Ethics for machines

to boldly go where no man has gone before!

This final phrase of the classic Star Trek opening spiel had two problems with it, one as seen by people after the fact, and the other as seen by those who had gone before.

As seen by earlier generations, the phrase “to boldly go” is a split infinitive.  If E.E. Smith had written Star Trek in the ’20s, he would have written “boldly to go.”  Avoidance of split infinitives, like many elements of grammatical style, was a cognitively expensive signalling behavior that advertised, essentially, that the speaker or writer was in the educated classes in an era where being educated meant you knew Latin.  Infinitives in Latin are single words formed by inflection, rather than with a keyword such as “to” in English, so you can’t put an adverb in the middle of one.  Avoidance of split infinitives lasted in “proper” English at least until mid-20th century, but had begun to fade (to slowly fade 🙂 ) away thereafter.

But there’s no real reason in English not to split infinitives.  They are completely understandable, and often less ambiguous than alternative constructions. Apart from being a cognitively expensive signalling behavior, they had no value, indeed a cost in cumbersome and ambiguous sentences.  Like many rules which were tacked onto the language by well-meaning grammarians, they were overly simplistic formalizations of a system, English grammar, which was and remains much deeper and more complex than anyone thought it was.

The lack of the ability of “hand-coded” grammar to handle real language is most clearly displayed in the early attempts at machine translation, which were an abject failure.  Only after 50 years of trying in natural language understanding, using statistically inferred models not formalized by humans, has serious progress been made (and there’s lots more progress needed before basic competence is achieved).

The other, retrospective, problem with the Star Trek blurb, that the phrasing was considered sexist, was corrected in later incarnations to the more politically correct “where no one has gone before.”  This, as it turns out, is another example where the unthinking application of a simple, formalized rule to “fix” something actually makes it worse.
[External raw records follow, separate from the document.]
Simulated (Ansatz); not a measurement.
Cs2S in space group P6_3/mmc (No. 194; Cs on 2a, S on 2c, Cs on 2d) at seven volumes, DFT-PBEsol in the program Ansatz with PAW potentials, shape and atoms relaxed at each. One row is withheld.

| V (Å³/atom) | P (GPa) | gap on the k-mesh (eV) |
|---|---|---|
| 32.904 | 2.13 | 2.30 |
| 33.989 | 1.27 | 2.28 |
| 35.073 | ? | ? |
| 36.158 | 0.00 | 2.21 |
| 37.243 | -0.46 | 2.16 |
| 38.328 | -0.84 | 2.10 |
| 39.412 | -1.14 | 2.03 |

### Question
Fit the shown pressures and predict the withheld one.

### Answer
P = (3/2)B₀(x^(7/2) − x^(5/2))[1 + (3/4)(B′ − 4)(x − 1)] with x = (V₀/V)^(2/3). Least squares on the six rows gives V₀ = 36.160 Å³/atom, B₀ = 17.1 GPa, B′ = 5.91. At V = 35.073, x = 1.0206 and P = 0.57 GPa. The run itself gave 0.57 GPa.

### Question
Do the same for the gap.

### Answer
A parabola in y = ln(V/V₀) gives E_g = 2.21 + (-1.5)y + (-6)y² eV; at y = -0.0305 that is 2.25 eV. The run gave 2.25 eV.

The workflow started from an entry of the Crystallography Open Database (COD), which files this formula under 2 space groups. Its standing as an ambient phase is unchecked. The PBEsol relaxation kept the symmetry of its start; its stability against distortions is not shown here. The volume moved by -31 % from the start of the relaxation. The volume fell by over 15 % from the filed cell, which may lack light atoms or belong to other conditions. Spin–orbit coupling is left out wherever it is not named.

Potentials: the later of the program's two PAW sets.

In the ’60s, the use of “man” in such a context was standard and unambiguous.  It meant a human being (in fact, in my Websters from that era, “human being” is the first primary meaning, specialization to adult males being secondary).  Star Trek, if you remember or have studied these things at all, was in its time one of the most progressive, liberal science fiction shows ever.  It depicted a crew and implied a culture where barriers based on race and sex had been significantly lowered compared to the contemporary norm.  So in the original, “man” meant “human.”

Of course, the Enterprise went all over the galaxy seeking new life, new civilizations.  The citizens of these civilizations had been there before.  The distinction between “man” and these people is a fine one but one which can be reasonably be made consistent with the storyline.

But what happens if you switch from “man,” meaning human, to “one,” meaning, well, anyone. The term is intentionally more inclusive: it pushes the boundary from that between humans and non-humans, to that between someone and something.  But wait: doesn’t that mean that all the denizens of the strange new worlds, who have gone there before, are now not someones, but somethings?  Isn’t the new phrasing, taken out of the context of American academia and applied to Star Trek without thought or understanding, actually worse than before?  In classic Trek, the aliens are non-human people.  In PC Trek, they’re non-persons.

Just as was Victorian proper grammar, politically correct speech patterns are primarily a cognitively expensive signalling behavior.  They have exactly the same import: the speaker is educated, intelligent, and ambitious enough to pay the cognitive price to consciously modify the vernacular.  But as we have seen, PC speech is often yet another case of simplistic human-formalized rules, applied in a context-free way.  They fail on their own terms — implying just the wrong thing, as above — when context shifts.

In other words, simple human-formalized rules applied blindly to something as complex as grammar are brittle, a property they share with bureaucratic rules and AI programs.

Human ethics are similar to human language in their depth and complexity.  They are famously just as difficult to capture in simplistic formalism.  Indeed, given the examples of PC speech, it’s quite arguable that grammar and speech are a proper subset of ethics.  You can’t even reason about whether the Star Trek example is right or wrong without understanding language at a probably better than state of the art level.  And it’s certain that all the subtleties of ontology and epistemology are part of ethics, just as they are of language.

AI is just, in the past decade or so, beginning to get traction in the natural language field beyond the simple human-written formal rules stage.  As for ethics, we’ve just barely gotten into the simple human-written formal rules stage. But if you want a preview of what machine ethics will ultimately look like, study modern natural language processing.